This example copies 256 bytes from $0400 to $0600 and requires 3328 cycles for loop and other 8 for initial ldx and rts. It also uses 12 bytes of memory.

Another version can be more flexible, in order to choose which page should be used for source and destination:

      stx r + 2               // 4 cycles - 3 bytes
      sty w + 2               // 4 cycles - 3 bytes
      ldx #0                  // 2 cycles - 2 bytes
  r:  lda $ff00,x             // 4 cycles - 3 bytes
  w:  sta $ff00,x             // 5 cycles - 3 bytes
      inx                     // 2 cycles - 1 byte
      bne r                   // 2 cycles - 2 bytes
      rts                     // 6 cycles - 1 byte

This routine expects source page in .X and destination page in .Y. Then with some self-mod code, pages are used instead of $ff00. This example requires 3328 cycles for loop and other 16 for init and rts. It also uses 18 bytes. Before calling, there are also a ldx and ldy instructions for page settings.

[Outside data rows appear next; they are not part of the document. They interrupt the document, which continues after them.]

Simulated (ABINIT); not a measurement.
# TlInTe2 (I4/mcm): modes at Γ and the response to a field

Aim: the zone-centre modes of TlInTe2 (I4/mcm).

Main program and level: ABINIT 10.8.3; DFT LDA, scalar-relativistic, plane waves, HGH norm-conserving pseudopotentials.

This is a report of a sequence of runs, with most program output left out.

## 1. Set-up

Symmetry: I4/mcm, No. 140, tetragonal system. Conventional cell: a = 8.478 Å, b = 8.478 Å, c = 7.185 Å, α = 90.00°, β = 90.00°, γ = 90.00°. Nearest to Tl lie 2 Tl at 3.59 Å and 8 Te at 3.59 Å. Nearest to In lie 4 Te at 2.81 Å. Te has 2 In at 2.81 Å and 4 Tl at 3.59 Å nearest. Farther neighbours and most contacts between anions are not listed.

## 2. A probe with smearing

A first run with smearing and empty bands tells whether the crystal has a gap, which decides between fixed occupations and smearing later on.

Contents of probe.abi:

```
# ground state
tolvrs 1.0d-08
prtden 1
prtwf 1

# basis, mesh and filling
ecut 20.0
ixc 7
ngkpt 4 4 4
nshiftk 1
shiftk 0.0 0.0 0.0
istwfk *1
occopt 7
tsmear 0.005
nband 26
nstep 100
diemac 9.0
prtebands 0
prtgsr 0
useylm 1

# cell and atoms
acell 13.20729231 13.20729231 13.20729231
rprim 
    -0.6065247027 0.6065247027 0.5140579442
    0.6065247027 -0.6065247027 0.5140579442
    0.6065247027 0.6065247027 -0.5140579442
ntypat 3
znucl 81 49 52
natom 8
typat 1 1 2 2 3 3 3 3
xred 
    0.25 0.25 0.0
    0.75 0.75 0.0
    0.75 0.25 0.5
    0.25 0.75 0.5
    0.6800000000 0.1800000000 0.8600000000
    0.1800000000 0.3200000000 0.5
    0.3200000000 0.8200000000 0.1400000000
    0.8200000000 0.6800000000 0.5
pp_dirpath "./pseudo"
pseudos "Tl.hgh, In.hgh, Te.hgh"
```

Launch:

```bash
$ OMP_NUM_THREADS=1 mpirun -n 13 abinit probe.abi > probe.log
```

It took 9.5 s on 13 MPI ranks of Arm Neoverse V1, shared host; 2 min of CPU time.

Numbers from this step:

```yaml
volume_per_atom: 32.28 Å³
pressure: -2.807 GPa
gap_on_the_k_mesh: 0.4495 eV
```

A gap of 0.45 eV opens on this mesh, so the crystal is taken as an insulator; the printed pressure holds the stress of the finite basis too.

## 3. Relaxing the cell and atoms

At this point there are no major improvements that can be made. To write a better algorithm it is necessary to completely change the solution setup. Among the innovations that the C128 brings with it is the possibility of relocating page 0 and page 1. The relocation of pages 0/1 is carried out by changing the value of the addresses between $D507 and $D50A (see memory reference). By appropriately entering the parameters it is possible to indicate on which memory area the two pages must be mapped and also on which block (the first or second 64Kb of RAM).

Regarding copying between memory areas, let’s see how relocation can be exploited.

// Zero page location labels
      .label TEMP   = $fe

      sei                     // 2 cycles - 1 byte
      stx r + 2               // 4 cycles - 3 bytes
      tsx                     // 2 cycles - 1 byte
      stx TEMP                // 2 cycles - 2 bytes
      sty $d509               // 4 cycles - 3 bytes

      ldx #0                  // 2 cycles - 2 bytes
      txs                     // 2 cycles - 1 byte
  r:  lda $ff00,x             // 4 cycles - 3 bytes
      pha                     // 3 cycles - 1 byte
      dex                     // 2 cycles - 1 byte
      bne r                   // 2 cycles - 2 bytes

      ldx #1                  // 2 cycles - 2 bytes
      stx $d509               // 4 cycles - 3 bytes
      ldx TEMP                // 3 cycles - 2 bytes
      txs                     // 2 cycles - 1 byte
      cli                     // 2 cycles - 1 byte
      rts                     // 6 cycles - 1 byte

This code requires 2816 cycles for loop and 31 other cycles for preparing and closing copy routine (2847 total cycles). It also requires 30 bytes of memory.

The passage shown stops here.